On Thursday, Judge William T. Lawrence of the District Court for the Southern District of Indiana dismissed a lawsuit brought by a plaintiff who claimed that an action filed against him in Pike Township violated the Federal Debt Collection Practices Act because he neither lived in the township nor signed a contract there. Township courts in Marion County hear small claims complaints regarding sums of less than $6,000.

“The small claims township courts do not constitute judicial districts,” Lawrence wrote, citing a Circuit Court ruling from Illinois, Newsom v. Friedman, 76 F.3d 813 (7th Cir. 1996). “The venue requirements for filing in small claims court make clear that any township court may hear a claim within the limits of its subject-matter jurisdiction.”

Lawrence dismissed Mark Suesz, individually and on behalf of a class, et al., v. Med-1 Solutions, LLC, 1:12-CV-1517. Med-1 was granted dismissal on its contention that filing in the county where a defendant lived was sufficient. Lawrence wrote the Newsom ruling found that the definition of “judicial district” was unambiguous, and in Indiana, the meaning is the counties that constitute judicial circuits.

“The structure and function of the township small claims courts in Marion County do not fall with the definition of a judicial district. It follows that Med-1 was not required under the FDCPA to file in the township where Suesz lived or signed the contract,” Lawrence ruled. “It was therefore not a violation of FDCPA for Med-1 to file in another township small claims court within Marion County, and Med-1 is entitled to dismissal of the claim against it.”

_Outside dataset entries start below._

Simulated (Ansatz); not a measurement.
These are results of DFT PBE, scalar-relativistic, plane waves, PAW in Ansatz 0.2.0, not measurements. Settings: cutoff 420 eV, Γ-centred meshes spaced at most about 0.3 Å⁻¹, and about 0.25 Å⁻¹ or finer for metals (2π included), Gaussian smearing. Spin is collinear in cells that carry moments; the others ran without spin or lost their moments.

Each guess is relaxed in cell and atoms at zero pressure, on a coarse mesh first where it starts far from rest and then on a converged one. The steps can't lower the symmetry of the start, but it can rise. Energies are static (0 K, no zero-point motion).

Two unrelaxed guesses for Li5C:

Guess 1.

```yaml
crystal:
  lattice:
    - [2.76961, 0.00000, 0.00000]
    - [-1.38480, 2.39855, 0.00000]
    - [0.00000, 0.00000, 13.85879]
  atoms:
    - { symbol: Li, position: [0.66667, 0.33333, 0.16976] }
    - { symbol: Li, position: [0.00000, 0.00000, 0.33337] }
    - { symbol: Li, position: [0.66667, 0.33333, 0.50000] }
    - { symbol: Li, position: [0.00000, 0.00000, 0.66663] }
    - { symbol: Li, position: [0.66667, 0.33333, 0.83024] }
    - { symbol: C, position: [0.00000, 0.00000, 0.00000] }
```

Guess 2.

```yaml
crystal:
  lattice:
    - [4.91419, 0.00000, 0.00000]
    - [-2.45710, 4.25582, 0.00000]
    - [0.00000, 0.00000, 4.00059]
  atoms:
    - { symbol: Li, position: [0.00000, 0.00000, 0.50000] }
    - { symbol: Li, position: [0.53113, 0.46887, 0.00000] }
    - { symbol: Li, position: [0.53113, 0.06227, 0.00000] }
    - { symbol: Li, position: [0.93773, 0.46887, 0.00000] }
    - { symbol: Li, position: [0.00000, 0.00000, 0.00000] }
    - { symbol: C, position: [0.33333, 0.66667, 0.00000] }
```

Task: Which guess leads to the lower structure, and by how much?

Suesz also had the opportunity to request a change of venue, Lawrence noted.

Numerous class-action suits have been filed seeking relief under FDCPA for allegations of forum shopping, in which large-volume collections filers concentrated their suits in one of the nine township courts.

Allegations of abuses led to reforms in the courts spurred by an advisory committee formed after Court of Appeals Judge John Baker and Senior Judge Betty Barteau issued a report that recommended an overhaul in the way the courts were structured and reforms in the way they did business. The study and report followed a Wall Street Journal article that focused on forum-shopping.